Reputation: 1
I'm trying out some samples using existing SMOTE packages. So I was trying performanceEstimation
package, and followed their sample code for SMOTE. Below is the code as reference:
## A small example with a data set created artificially from the IRIS
## data
data <- iris[, c(1, 2, 5)]
data$Species <- factor(ifelse(data$Species == "setosa","rare","common"))
## checking the class distribution of this artificial data set
table(data$Species)
## now using SMOTE to create a more "balanced problem"

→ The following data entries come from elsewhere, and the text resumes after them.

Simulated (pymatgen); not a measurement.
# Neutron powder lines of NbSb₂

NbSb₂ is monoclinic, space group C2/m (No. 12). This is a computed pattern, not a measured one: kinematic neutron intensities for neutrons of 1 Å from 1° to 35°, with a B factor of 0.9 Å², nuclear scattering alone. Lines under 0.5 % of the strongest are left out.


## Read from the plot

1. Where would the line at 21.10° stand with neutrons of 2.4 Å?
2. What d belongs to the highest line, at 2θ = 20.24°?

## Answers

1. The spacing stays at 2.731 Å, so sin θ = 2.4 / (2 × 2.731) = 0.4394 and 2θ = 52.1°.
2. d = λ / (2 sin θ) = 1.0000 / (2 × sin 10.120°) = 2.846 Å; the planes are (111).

newData <- smote(Species ~ ., data, perc.over = 6,perc.under=1)
table(newData$Species)
## Checking visually the created data
## Not run:
par(mfrow = c(1, 2))
plot(data[, 1], data[, 2], pch = 19 + as.integer(data[, 3]),
main = "Original Data")
plot(newData[, 1], newData[, 2], pch = 19 + as.integer(newData[,3]),
main = "SMOTE'd Data")
## End(Not run)
Link: https://cran.r-project.org/web/packages/performanceEstimation/performanceEstimation.pdf
in the result for new data, i noticed that the majority samples are being generated as duplicates. below how the results look like:
.. | Sepal.lenght | Sepal.Width | Species |
---|---|---|---|
146 | 6.7 | 3.0 | common |
146.1 | 6.7 | 3.0 | common |
106 | 7.6 | 3.0 | common |
60 | 5.2 | 2.7 | common |
107 | 4.9 | 2.5 | common |
107.1 | 4.9 | 2.5 | common |
107.2 | 4.9 | 2.5 | common |
the first column here is the index that you can see when you run "newData", or click on the newData variable in the Environment tab in RStudio. Just a note, the above table is just some snippet that i picked from result. common is the class in iris dataset.
So the question(s) here is,
As I understand, SMOTE undersamples majority class and oversamples minority class, and the oversampling portion generates a synthetic sample. the last 3 rows in above table are duplicates.
If you run the code, you will see the rows, indexed as decimals. I've tried to search around, but I couldn't find similar question in any of the forums. another point is that, I've tried other packages,and obtained similar results.
Upvotes: 0
Views: 789
Reputation: 78
To first question: If your goal is to achieve a balanced dataset, you do not have to oversample the majority class. e.g. class 1 is 100 and class 2 is 50 (like in your iris example) ... you can only oversample class 2 from 50 to 100 and leave class one unchanged. Using performanceEstimation::smote
you can do:
newData <- performanceEstimation::smote(Species ~ ., data, perc.over = 1,perc.under=2, k =10)
table(newData$Species)
This results in 100 rare class and 100 common class.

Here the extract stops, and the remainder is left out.